With a few minor excursions, I have maintained a pretty constant weight since I was 15 (enjoy it while it lasts, I know). One notable exception was my first exchange in Germany, where the food my host parents cooked was soooo good that I ate everything I could, and came back almost unrecognizably fattened (love you Martin & Beate, and the butter sandwiches, looooved the butter sandwiches). But after returning home, a semester on the soccer team took care of that problem pretty fast. Prior to this trip the combination of sedentary lifestyle and stress-eating during the final push to finish the thesis defense--there were entire weeks where I only moved from my seat to pull something out of the fridge and use the toilet--gave me what Germans call a "Bauchlein", which is one of my favorite German words because it sounds so adorable (whether or not mine actually was adorable is up for debate), and translates literally to "little belly".

It took less than a week in Argentina for the Bauchlein to disappear.

I thank Tom, Ellen, and traveler's diarrhea.

Ellen and Tom. Badass mountain couple extraordinaire. Tom has a face (at least the parts not covered in mountain man beard), it's just not in this picture.

The night I arrived home from Las Leñas Day 1, I sat down with Ramón to explain the latest in the debit card situation and he pointed across the room to where a couple was sitting and eating dinner. I waved and said Hola, they waved back and responded, and I knew immediately: my people! Within five minutes of conversation it was established that all of us were splitboarders here to make the best of the rainstorm. I don't know many splitboarders. I know a fair number of Randonee skiiers, but until Tom and Ellen, my sister and her ex were the only splitboarders I knew. It's not a very common thing. Yet here were two people, doubling the number of splitboarders I had ever met, and they were fellow granola Pacific Northwesterners. I had a friendcrush.

Tom and Ellen had been splitboarding in Chile and Argentina for two months. They had been to all the places I wanted to go. They spoke Spanish. They knew the ropes as much as I had arrived utterly clueless and unprepared. I latched onto them like a flea to a dog's ass. When they said they were heading back up the mountain the next morning to check it out and go splitboarding, I tagged along.

We arrived at the mountain and despite another "snow and sun" forecast, it was raining. Again. When we checked in with the ski patrol team to ask about backcountry conditions, they said "absolutely not, avalanche danger is extreme." Raining. No backcountry. No bus down out of the rain until 5:30 that evening. We sat down for an overpriced coffee to discuss the situation (hitchhike down? play cards in the lodge all day? cough up the $80 for rainy lift skiing? nothing sounded appealing). We decided to hike, despite the rain. I mean, if you're going to be stuck in the rain, may as well be moving, right? The weather gods rewarded us for our courage: almost as soon as we decided that and grabbed our gear to set off, the rain started to clear up.

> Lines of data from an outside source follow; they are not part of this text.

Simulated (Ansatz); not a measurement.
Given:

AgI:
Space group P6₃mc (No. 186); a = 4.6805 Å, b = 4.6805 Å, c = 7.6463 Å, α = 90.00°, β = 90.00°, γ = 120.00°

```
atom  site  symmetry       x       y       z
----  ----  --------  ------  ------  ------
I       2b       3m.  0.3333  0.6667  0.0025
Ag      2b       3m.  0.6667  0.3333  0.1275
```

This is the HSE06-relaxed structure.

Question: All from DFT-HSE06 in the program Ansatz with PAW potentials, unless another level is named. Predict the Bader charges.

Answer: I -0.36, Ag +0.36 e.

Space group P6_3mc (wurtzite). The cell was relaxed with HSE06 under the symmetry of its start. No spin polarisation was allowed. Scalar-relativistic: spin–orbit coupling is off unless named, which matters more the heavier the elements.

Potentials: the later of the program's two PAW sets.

We decided to hike the resort. Splitboards were broken down, skins strapped on, and off we went. At first we worried that we'd get stopped and asked to not hike on the resort, since we weren't paying and were taking up precious run space. The only people we got stopped by were folks skiing who asked:

(1) why are you going uphill? (Tom's answer: "No hay dinero para un boleto!")

(2) isn't it hard? (My answer: [pant, pant])

(3) what are those things? (splitboards are pretty rare)

Tom and Ellen on their way up the mountain

Two and a half quad-burning hours of climbing later, we got to the top of the lift, and then came the hard part on exhausted quads, boarding down the slush. At the bottom I was done. Done done done. My legs were screaming in agony. So of course I got talked into doing it again. At which point we met David, who was so impressed by our badassery that he asked if he could buy us a round of beer. Within half a millisecond we had all independently answered "Yes! (Yesyesyes,ohgodyes)"

Ellen afterwards: "Did I answer too fast? I didn't mean to sound that desperate..."

Me: "Whatever, we are desperate."

Surest way to make friends with a bunch of filthy splitboarders: say the word "Beer".
Drinking on the lawn with David, Tom, and Ellen.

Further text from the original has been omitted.